The document said that regional teams of Hispanic Catholics will undergo a “discernment process” during 2024 to “see how they will continue their work and what their role would be for the duration of the 10-year plan.”

The bishops also said they plan to hold in 2031 a national celebration of the 500th anniversary of the apparition of Our Lady of Guadalupe, along with the promotion of the celebration of the anniversary “in dioceses across the United States.”

The intention of the quincentennial celebrations of Our Lady of Guadalupe, the bishops said, is to both mark and make way for “a new beginning of the evangelizing action of the Church.” 

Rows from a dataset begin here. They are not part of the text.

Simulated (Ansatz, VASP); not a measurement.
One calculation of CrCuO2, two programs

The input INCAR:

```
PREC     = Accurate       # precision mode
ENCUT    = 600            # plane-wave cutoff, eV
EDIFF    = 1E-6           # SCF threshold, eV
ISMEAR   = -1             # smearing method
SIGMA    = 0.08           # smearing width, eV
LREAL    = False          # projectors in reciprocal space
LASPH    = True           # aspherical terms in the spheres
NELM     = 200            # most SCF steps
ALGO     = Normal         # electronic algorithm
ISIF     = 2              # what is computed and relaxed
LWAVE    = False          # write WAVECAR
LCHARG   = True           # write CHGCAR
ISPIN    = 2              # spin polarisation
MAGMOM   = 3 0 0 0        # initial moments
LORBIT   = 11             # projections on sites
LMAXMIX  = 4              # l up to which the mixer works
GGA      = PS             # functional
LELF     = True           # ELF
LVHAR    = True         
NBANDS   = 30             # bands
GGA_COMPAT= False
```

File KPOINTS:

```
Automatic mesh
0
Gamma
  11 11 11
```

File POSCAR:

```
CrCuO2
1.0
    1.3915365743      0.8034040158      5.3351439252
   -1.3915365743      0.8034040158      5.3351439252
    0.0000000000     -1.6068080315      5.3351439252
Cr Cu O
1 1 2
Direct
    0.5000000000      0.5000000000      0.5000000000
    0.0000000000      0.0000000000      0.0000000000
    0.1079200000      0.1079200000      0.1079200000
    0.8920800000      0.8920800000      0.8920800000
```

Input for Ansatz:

The pastoral plan concluded with the following prayer:

God of infinite Mercy, you sent your risen Son to encounter the disciples on the way to Emmaus. Grant us today a missionary spirit, and send us forth to encounter our sisters and brothers: to walk with them in friendship, to listen to their hopes and dreams with compassion, and to proclaim your Word with courage, so that they might come to know you once again in the breaking of the bread. Make us all missionary disciples, and stay with us always, as we seek to share the joy of the Gospel with people of all generations, from every race, language, culture, and nation. We ask you this with burning hearts, filled with the Holy Spirit, in the name of Our Lord Jesus Christ and through the loving intercession of our Blessed Mother Mary, Our Lady of Guadalupe, Star of the New Evangelization in the Americas. Amen.